SymPy 2021-2022 Documentation Survey Analysis¶

SymPy ran a user survey about its documentation from November 29, 2021 to January 5, 2022. The primary purpose of the survey was to guide the SymPy Documentation work of Aaron Meurer as part of the CZI EOSS cycle 4 grant.

A total of 67 people responded. The survey was done on Google Surveys and was shared on the SymPy public mailing list and the @SymPy Twitter account. The survey consisted of 5 questions, all of which were optional. The results of these responses are summarized here. We would like to thank everyone who took and shared the survey.

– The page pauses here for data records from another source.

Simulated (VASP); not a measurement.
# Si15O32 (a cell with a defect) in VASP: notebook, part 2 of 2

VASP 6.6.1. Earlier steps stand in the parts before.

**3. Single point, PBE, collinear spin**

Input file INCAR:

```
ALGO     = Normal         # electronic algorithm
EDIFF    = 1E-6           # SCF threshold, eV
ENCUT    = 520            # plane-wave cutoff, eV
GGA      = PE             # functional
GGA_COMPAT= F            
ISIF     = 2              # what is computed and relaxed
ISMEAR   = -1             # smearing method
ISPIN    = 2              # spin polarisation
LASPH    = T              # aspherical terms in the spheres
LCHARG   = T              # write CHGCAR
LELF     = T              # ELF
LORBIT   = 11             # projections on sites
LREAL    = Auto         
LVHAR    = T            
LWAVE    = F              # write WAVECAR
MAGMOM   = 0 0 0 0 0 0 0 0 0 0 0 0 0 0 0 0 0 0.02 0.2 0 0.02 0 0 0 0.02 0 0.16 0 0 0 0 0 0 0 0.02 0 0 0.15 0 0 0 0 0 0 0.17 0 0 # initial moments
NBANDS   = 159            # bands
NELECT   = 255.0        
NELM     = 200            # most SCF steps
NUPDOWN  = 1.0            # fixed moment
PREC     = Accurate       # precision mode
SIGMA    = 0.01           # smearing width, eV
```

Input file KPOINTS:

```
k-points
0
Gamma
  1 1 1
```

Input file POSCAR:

A detailed analysis of the responses is provided below. At a high-level, there are three main takeaways from the results:

  1. The main SymPy documentation site (https://docs.sympy.org) is overwhelmingly the most popular resource that people use to get help with SymPy. This is true across all levels of experience. It is clear that the majority of the SymPy development team's documentation efforts should be made on the documentation site.

  2. There are many improvements that need to be made to the overall layout and organization of SymPy documentation site In particular, there are four improvements that would generally benefit:

    • The docs need better top-level organization. Some of this has already been done in our development documentation as part of the 2021 Season of Docs project by Joannah Nanjekye, but this is not yet visible to most users.
    • The docs could use a better Sphinx theme that provides better sidebar navigation. Some work is already being done to improve this.
    • The docs have many large pages which would benefit from being split into smaller pages.
    • There are several issues with the SymPy Live extension.
  3. We have been able to identify some primary areas of documentation that should be prioritized for the CZI project. Additionally, StackOverflow is a popular resource and we will therefore make heavy use of it for identifying areas where documentation needs improvement.

In [1]:
import pandas
import seaborn
import numpy as np
import matplotlib.pyplot as plt

import textwrap

# Set the plot format to SVG for better quality plots
from matplotlib_inline.backend_inline import set_matplotlib_formats
set_matplotlib_formats('svg')

%matplotlib inline
In [2]:
df = pandas.read_csv('responses.csv')
In [3]:
# The data contains some columns from questions that weren't actually on the survey. Remove those.
bad_keys = []
for key in df.keys():
    if df[key].isna().all():
        bad_keys.append(key)
df = df.drop(columns=bad_keys)
In [4]:
timestamp, undocumented, other_examples, other_comments, resources, experience_level = df.columns
In [5]:
def flattened_series(s):
    return pandas.Series(
        np.concatenate(
            np.array(s.apply(
                lambda i: [] if 
                pandas.isna(i) else i.split(', ')))))

Experience Level¶

The first question asked the respondents to place their SymPy experience level on a scale of 1 to 5, with 1 being "novice user" and 5 being "expert user".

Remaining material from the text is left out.